Rumours abounded that he had immersed himself so fully in the character that it was either now or never, kill Ziggy Stardust off or be swallowed entirely by Ziggy Stardust. Diamond Dogs (1974) gave Bowie his American breakthrough and he decided to relocate to the States. He became hugely influenced by Philadelphia soul, releasing Young Americans (1975) and gaining a No.1 single with Fame, which was co-written with John Lennon, Bowie had come back from space and conquered America.
Parading now, as the Thin White Duke, he defined his ascendancy in the game with Station to Station (1976), it made the star from the stars, a superstar. He lived up to the label, his debauchery is quite the legend, but true to form, the chameleon moved on, retiring to Berlin, living and working in relative seclusion. In Berlin, he studied art and began working with pioneering electronic sound musician Brian Eno. He released a trilogy of albums during his Berlin sojourn – Low (1977), Heroes (1978) and Lodger (1978).

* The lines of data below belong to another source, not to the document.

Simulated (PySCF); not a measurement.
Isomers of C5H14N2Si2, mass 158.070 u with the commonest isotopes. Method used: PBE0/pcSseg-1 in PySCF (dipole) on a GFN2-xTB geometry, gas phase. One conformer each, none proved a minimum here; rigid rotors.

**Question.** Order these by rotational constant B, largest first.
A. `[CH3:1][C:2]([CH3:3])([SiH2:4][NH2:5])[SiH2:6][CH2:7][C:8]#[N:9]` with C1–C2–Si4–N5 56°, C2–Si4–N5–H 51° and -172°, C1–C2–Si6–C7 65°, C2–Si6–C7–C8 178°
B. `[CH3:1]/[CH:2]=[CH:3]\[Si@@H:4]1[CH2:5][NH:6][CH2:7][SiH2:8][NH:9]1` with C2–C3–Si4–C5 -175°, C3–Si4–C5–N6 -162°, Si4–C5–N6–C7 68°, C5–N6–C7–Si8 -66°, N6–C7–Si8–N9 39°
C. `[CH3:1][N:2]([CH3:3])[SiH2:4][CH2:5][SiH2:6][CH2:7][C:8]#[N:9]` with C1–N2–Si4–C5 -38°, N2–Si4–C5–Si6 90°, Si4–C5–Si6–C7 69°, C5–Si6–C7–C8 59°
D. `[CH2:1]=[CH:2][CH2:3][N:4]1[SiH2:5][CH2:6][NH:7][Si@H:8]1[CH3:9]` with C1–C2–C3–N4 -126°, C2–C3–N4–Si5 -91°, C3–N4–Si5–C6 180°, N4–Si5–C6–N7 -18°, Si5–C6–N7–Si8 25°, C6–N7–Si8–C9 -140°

Critics and fans alike were confused at these ground-breaking albums but his megastar status ensured they were bought and to a certain extent universally appreciated. Job done and he was on the move again, recording Scary Monsters (1980) which contained the seminal Ashes to Ashes, the space oddity continued. The eighties arrived, Bowie once again had his finger on the pulse, his Let’s Dance (1983) was commercial, overstated, inflated and plush. It’s singles were released with innovative videos, three of which became international hits – China Girl, Modern Love and Let’s Dance.